Warning from history: “The extent of off-balance-sheet borrowing among local governments isn’t known, but could be as high as 40 trillion renminbi (US$5.78 trillion). That’s a debt iceberg with titanic credit risks,” rating agency S&P Global revealed.

The property giant disappeared into a US$300 billion black hole. 

Delve deeper: The debt dilemma has been exasperated by a real estate crisis triggered by the collapse of Evergrande in 2021. The property giant disappeared into a $300 billion black hole before a state-backed bailout.

Big picture: “There is a very real risk that China could suffer the same fate as Japan, which is still struggling to emerge from an extended period of economic stagnation that began in the 1990s,” Zhiwu Chen, of the Hong Kong Institute for the Humanities and Social Sciences and professor of finance at the University of Hong Kong, said.

Between the lines: “Japan’s troubles were caused, in part, by a burst real estate bubble and financial-sector problems similar to what China is now facing,” he wrote in a commentary for The New York Times at the weekend.

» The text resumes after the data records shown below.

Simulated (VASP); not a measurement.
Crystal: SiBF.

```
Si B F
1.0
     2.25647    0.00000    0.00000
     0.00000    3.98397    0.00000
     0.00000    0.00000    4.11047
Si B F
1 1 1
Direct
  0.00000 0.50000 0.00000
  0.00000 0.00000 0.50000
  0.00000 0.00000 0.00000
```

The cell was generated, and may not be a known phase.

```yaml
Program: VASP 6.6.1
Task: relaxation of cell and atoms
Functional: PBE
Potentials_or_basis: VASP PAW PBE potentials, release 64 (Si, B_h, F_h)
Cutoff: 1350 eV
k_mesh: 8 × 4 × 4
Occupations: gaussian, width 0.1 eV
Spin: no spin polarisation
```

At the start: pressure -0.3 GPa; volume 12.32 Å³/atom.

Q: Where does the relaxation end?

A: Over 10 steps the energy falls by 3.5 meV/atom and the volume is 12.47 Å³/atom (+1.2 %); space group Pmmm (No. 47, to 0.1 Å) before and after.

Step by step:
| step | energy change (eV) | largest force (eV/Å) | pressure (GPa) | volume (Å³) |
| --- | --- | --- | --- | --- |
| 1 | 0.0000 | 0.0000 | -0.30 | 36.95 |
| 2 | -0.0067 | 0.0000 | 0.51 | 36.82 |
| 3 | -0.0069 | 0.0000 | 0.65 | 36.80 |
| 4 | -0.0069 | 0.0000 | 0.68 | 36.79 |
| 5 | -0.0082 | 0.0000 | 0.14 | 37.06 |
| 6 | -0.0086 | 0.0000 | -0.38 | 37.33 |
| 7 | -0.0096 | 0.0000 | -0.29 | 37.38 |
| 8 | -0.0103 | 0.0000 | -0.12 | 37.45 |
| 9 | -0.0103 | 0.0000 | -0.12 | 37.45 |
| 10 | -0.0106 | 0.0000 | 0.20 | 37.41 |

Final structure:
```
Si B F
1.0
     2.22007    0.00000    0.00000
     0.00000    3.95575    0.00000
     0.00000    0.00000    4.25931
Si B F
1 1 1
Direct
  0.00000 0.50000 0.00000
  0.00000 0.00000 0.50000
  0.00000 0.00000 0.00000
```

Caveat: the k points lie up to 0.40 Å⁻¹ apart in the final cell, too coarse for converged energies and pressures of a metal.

Risk factor: “China’s regulatory troubleshooters have proven the financial doomsayers wrong again and again. But their biggest test may yet lie ahead,” Chen concluded.

China Factor comment: The sluggish state of the world’s second-largest economy can be traced to the tangled web of red threads being pulled by Beijing. The tighter they become, the greater the risk of unraveling the entire economic edifice.